Financial Ethics in the Institute of Religious Works

In probing corruption leads in the Vatican Bank, Italian financial police stumbled on to a plot back in July 2012 to smuggle €20 million into Italy.[1] The alleged culprits include a monsignor, a financial broker, and a former member of Italy’s secret service. For his part, the cleric is said to have had people pretend to have given him donations of €560,000 so he could furtively pay the financial broker for his role. Crime, Italian politics, and the Vatican Bank—hardly a novel discordant tune. That not just any bank, but that of a Church, could stray so far from what would reasonably be expected from a bank whose formal name is the Institute of Religious Works boggles the mind. Even so, the intersection of ethics, religion and business is fraught with complexity.  A religious verdict from ethical premises is possible nevertheless.

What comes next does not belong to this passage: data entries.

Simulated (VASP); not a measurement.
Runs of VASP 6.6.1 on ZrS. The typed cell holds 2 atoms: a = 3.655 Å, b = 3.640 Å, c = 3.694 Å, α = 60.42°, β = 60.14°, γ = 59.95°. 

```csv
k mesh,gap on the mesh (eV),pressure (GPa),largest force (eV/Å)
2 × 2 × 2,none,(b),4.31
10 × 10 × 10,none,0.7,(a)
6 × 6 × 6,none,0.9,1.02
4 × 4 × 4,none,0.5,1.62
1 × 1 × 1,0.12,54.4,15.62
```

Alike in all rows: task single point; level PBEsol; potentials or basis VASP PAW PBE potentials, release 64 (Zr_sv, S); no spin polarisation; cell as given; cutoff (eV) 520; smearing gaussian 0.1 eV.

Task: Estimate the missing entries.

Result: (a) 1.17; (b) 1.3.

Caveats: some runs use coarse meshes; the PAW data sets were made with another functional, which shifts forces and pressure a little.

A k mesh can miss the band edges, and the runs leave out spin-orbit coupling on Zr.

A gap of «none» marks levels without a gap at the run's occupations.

Generally speaking, religion does not boil down to ethics. John D. Rockefeller was unethical in restraining trade when he ran Standard Oil. Yet pressing the railroads for excessive rebates and drawbacks (compensation from the railroads serving other customers) does not de-legitimate the titan’s claim to have been a Christ-figure in saving “drowning” competitors. Theological inconsistency, rather than unethical conduct, would be needed to expunge Rockefeller’s industrial-religious identity. Such inconsistency can be found in Rockefeller having forced competitors unwilling to be bought out into bankruptcy; Jesus did not inflict harm on people who refused to follow him. Human ethical systems cannot limit God, which is omnipotent.

Divine-sourced ethical principles, such as those in the Ten Commandments, are regarded as religious in nature, rather than merely soured in a human ethical system. Accordingly, were Rockefeller to have broken one of the Ten Commandments in running Standard Oil, his commercial-religious identity could be assailed. In the case of Msgr. Scarano at the Vatican Bank, his clerical, not to mention Christian, identities are vulnerable to the allegations that he bore false witness and stole money from the Vatican. That Kant concluded from his ethical system that lying can never be ethical is irrelevant. However, that Kant’s categorical imperative can be re-stated as, Treat other rational beings not just as means, but also as ends in themselves, suggests that Kant’s theory can be understood as the Golden Rule, which is binding in religious terms. Hume’s theory that determining something as unethical “just is” the psychological sentiment of disapproval finds no such corresponding theological ethic and is thus invalid in assessing the commercial-religious identities of either Rockefeller or Scarano.

As with Rockefeller, the case of Scarano begs the question, how can a person so religiously inclined so delude oneself in such matters?  If driving a car well were important to me, I would be double sure that my driving is as flawless as possible. I would ask friends to ride along or follow me from behind to assess my driving. Were one of them to tell me that my passing skills leave much to be desired, I would work on them—maybe even take a driving lesson. Of course, no one can be a perfect driver. So too, Scarano cannot be sin-free. Even so, were I to be a really bad driver and yet represent myself as highly skilled, people would naturally wonder about my state of mind. At the very least, the sustained cognitive dissidence (i.e., allowing for or ignoring hypocrisy in one’s conduct) likely in Scarano’s mind raises the question of the clerical screening process for mental health.

Moreover, that the Institute for Religious Works has been embroiled in charges of corruption time and again suggests that cognitive dissidence has come to characterize the Vatican’s culture. Considering the questionable prioritizing of avoiding a scandal over defrocking and turning in rapist priests, a pattern of cognitive dissidence can be suspected. The question is perhaps what religious works would look like. From this answer, the question would pertain to how finance could be put into service without undercutting the religious nature of the works.

In conclusion, ethical conduct, religion and finance are a tricky business not easily disentangled. A preliminary point can nevertheless be made with some certainty. Specifically, unethical conduct does not necessarily invalidate a religious identity in a person’s commercial or financial role. The ethical principle would have to be part of a divine decree, such as in the Decalogue, to contradict the assumed commercial religiousity.  A human-constructed ethical theory or principle cannot by definition limit God’s omnipotence (i.e., all-powerful), whereas God’s making of a moral divine decree cannot contradict God’s nature, or essence. Both Rockefeller and Scarano can be found culpable in religious-ethical terms bearing on Christianity even though it is possible to be both unethical and religious without contradiction.


1.  Gilles Castonguay and Liam Moloney, “Vatican Bank Probe Leads to Three Arrests,” The Wall Street Journal, June 28, 2013.